Traditional mathematics writing can be quite formal and dense. But using the same principles of clear and direct language as used in other writing can help readers – whether they are mathematicians, other scientists or a more general audience – to better understand the content.

For example, content written by mathematicians for mathematicians often outlines a chain of reasoning, beginning with definitions and axioms, and defining terminology and symbols, before moving on to the results. In laying out a complex chain of reasoning, active, concise language is a big help to the reader. The work can refer to technical, formally defined components, but at the same time use straightforward grammatical constructions that help the reader follow the logic:

PROOF. We begin by showing that \(B+C\) is self-adjoint. The same argument used to prove Lemma 14(iii) shows that

\(A^2=B^2+C^2=(B±C)^2\).

Because \(B+C\) is clearly symmetric it is now sufficient, by Lemma 3, to …
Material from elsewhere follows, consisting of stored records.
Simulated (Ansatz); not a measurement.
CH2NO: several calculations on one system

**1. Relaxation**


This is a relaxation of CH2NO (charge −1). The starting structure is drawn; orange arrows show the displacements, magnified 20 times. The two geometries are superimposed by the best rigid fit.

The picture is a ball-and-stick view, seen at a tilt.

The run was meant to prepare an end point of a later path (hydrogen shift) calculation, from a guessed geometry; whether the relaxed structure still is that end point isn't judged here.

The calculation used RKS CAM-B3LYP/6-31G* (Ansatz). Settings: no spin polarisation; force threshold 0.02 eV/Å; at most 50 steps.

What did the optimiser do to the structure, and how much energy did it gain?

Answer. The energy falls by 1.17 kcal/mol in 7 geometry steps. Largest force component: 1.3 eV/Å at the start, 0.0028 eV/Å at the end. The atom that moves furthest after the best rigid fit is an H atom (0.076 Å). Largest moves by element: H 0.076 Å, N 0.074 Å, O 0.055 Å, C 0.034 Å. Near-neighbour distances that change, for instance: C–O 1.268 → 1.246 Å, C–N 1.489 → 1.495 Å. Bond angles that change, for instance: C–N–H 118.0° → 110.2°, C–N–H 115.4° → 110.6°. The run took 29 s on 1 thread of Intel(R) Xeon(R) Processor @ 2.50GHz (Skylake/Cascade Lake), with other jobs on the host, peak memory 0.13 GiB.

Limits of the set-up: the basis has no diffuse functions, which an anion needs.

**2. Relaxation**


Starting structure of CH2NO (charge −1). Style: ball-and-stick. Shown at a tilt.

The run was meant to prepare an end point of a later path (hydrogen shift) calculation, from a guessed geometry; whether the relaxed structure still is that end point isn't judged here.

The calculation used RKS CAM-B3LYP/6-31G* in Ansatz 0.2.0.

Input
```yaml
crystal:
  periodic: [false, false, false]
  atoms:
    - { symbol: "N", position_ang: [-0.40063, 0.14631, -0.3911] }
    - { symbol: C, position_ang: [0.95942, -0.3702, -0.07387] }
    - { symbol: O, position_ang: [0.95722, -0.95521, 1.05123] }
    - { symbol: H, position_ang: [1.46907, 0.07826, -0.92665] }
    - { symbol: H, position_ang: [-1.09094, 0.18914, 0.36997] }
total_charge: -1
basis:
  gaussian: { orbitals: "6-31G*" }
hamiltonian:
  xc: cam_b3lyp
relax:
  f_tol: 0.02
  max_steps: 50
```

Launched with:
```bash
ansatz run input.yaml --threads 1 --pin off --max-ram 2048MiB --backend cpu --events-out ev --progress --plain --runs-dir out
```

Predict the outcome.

Source: Bernau SJ (1968). The square root of a positive self-adjoint operator. *Journal of the Australian Mathematical Society* 8(1):17–36.

The pitfalls found in science and technology writing are also found in mathematics writing. These include:

- unnecessarily complex words and jargon
- long sentences, often with unnecessary words
- passive voice and the use of third person instead of first person
- abstract nouns and verbs
- long strings of modifiers (adjectives) before a noun.